I stumbled across the concept of differential entropy and was left puzzled by the Wikipedia page Limiting density of discrete points.
The related "talk page" Talk: Limiting density of discrete points added to my confusion.
The first points where I struggled is based on the statement that Shannon's differential entropy is not dimensionally correct, which is objected to in the Talk page.
The differential entropy is given by
$$ h(x) = – \int p(x) \log p(x) \mathrm{d}x $$
The Wiki page argues that as $h$ is to be dimensionless, the probability density must have dimension "$1 / \mathrm{d}x$" , which would result in the logarithm argument not being dimensionless.

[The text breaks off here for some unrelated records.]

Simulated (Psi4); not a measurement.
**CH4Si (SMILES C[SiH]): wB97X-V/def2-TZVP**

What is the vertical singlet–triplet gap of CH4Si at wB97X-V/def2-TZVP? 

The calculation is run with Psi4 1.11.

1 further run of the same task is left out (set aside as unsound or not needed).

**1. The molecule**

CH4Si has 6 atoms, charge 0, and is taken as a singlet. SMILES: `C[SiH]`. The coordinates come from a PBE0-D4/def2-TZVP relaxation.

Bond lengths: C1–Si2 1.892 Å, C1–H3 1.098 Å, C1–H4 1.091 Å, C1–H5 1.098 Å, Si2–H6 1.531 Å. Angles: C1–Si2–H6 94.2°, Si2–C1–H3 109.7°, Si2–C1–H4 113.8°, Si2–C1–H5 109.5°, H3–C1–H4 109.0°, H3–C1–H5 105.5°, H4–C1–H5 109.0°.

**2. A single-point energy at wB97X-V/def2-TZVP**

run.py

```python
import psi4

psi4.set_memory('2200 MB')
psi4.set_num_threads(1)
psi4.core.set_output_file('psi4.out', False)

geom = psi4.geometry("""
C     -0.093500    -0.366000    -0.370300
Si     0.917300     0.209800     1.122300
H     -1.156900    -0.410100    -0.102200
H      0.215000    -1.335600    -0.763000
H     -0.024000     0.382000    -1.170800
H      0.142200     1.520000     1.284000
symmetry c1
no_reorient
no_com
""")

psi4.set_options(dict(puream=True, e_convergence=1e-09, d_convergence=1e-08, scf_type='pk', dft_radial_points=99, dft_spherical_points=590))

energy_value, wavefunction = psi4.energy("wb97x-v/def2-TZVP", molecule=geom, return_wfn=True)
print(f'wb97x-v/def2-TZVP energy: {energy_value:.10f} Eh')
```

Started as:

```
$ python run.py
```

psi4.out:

This made sense to me actually, as a probability density will not be dimensionless.
Yet, on the talk page (second link above), the following objection is presented.
The differential entropy is the limit as $\Delta \to 0$ of a Riemann sum
$$ -\sum p(x)\Delta \log \big( p(x) \Delta \big) $$ which, so it is argued, is dimensionally consistent as $p(x) * \Delta$ is dimensionless.
The latter can be written as
$$-\sum p(x)\Delta \log \big( p(x) \big) -\sum p(x)\Delta \log ( \Delta ) $$
and, while the second term could be proven to vanish, the first term yields the differential entropy formula.
The first question is, who is right in this argument?
I understand that a term as $\log (A *B) $ where $A$ and $B$ are quantities with dimensions say of length and inverse of length, can be written as $\log(A) + \log(B)$. The argument of the logarithm is not dimensionless, but the whole expression is ultimately at least invariant to a change of units. Yet, in the manipulation presented in the second link, a term vanishes, and the expression is not independent of the units chosen.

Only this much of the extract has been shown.